To illustrate, consider an insurance company that has three principal lines of business and presents them in financial statements: life insurance, homeowners insurance and automobile insurance. The company splits the segments into eastern and western regions (one level below the operating segments). It recently purchased another entity that underwrote homeowners insurance in New York State. Thus, conceptually, the eastern region of the homeowners insurance segment of the business stands to profit from the acquisition. Accordingly, the company would assess the goodwill at the level of the eastern region of the homeowners insurance segment.

FAIR VALUE MEASUREMENTS

Businesses don’t like the reporting unit requirement because of the difficulty they have determining the fair value of the segment. Many finance managers believe that the current price at which their company stock trades does not reflect its fair value. Instead, the stock is either undervalued or occasionally overvalued. Thus, the current stock price may not be a perfect proxy for the value of their company. However, for accounting purposes, stock price represents an ideal estimate for fair value because it is objective and verifiable; people don’t have to make assumptions. For conducting an impairment test, CPAs will welcome using stock price as a measure of fair value. When the reporting unit is the company as a whole, the current stock price will represent the company’s fair value.

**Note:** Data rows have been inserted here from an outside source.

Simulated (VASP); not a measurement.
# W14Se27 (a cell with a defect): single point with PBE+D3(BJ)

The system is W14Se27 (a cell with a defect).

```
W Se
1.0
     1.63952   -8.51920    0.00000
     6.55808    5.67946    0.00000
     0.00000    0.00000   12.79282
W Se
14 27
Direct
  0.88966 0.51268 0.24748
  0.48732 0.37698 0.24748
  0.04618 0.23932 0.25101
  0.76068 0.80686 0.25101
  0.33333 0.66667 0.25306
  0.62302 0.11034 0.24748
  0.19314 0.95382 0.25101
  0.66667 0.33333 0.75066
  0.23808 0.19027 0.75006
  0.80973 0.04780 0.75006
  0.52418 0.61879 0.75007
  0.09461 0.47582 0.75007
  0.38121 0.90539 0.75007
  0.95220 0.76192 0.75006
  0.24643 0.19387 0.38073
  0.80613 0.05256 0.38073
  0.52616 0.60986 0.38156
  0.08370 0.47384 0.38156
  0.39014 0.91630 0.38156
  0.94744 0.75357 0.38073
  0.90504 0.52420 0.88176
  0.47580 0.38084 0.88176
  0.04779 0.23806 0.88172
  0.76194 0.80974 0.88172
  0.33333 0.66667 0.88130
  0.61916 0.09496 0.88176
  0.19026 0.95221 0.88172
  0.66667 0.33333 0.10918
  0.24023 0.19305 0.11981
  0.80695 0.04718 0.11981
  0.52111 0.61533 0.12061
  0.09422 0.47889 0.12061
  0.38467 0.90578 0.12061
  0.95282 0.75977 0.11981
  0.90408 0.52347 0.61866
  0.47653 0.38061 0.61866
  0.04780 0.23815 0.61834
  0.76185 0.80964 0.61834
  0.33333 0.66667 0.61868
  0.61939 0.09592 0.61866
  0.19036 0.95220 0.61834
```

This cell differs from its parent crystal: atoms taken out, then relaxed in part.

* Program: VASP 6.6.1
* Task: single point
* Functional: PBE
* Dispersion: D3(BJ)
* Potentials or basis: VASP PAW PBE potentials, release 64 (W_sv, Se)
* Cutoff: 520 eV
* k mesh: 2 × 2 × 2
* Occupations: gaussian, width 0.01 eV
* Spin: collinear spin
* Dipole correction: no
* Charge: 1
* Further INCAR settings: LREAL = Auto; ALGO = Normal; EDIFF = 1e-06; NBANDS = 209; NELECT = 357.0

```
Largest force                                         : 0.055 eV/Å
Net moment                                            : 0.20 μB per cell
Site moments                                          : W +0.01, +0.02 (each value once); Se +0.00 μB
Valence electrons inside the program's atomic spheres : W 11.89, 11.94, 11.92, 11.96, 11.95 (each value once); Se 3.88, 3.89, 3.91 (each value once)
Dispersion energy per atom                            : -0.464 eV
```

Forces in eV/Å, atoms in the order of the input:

In the insurance company example noted above, the stock value of the entire company is available in the financial press. However, what is the value of the eastern region homeowners insurance business? Companies will use valuation models such as the discounted cash flow model or the residual income model to find out. Fair value measurements can be difficult and costly and CFOs may need to hire valuation experts to perform them.

Companies are not required to perform the annual impairment test at the close of the fiscal year, but they must perform the initial step of the impairment test within the first six months after the beginning of their fiscal year. Additionally, they can perform the fair value measurement for each reporting unit at any time as long as they use one measurement date consistently from year to year. Companies may choose different measurement dates for various reporting units. The standard also provides for interim testing of goodwill impairment between annual tests when circumstances might reduce the fair value of the reporting unit below its carrying value. Examples are a market decline, regulatory action, new competition or a loss of key personnel. Financial statement preparers will do the following for interim testing:

Identify the reporting units affected by the acquisition and recognition of goodwill.

Identify the goodwill and other net assets associated with the reporting unit as well as the model and key assumptions to be used to measure the fair value of that reporting unit.

Refrain from recalculating the fair value of the reporting unit each year if its components have not changed since the previous fair value calculation, the previous fair value amount was substantially greater than the unit carrying amount and no evidence exists that the current fair value of the reporting unit may be less than the current carrying amount.

Finally, interim testing will be necessary when a company expects to sell or dispose of a reporting unit or a significant portion of one. A significant asset group in the reporting unit is tested for recoverability under Statement no. 121, Accounting for the Impairment of Long-lived Assets and for Long-lived Assets to be Disposed of. (Statements no. 141 and 142 rescind prior FASB guidance, APB Opinion no. 16, Business Combinations, and APB Opinion no. 17, Intangible Assets. )

IMPLEMENTATION STEPS

Companies will not have to test existing goodwill for impairment immediately on adoption unless an indicator of impairment, such as a significant market decline in equity, exists. However, they must conduct a benchmark goodwill assessment within six months of adoption for all significant prior acquisitions, which will be the first determination of current goodwill value. Because companies must conduct goodwill impairment tests annually, the standard does not require them to benchmark assessments after an acquisition or internal reorganization that changes their reporting structure. But to perform the next annual impairment test of a reporting unit created or modified by an acquisition or reorganization, financial statement preparers must identify goodwill and other net assets associated with the reporting unit, including the model and key assumptions used to measure the unit’s fair value.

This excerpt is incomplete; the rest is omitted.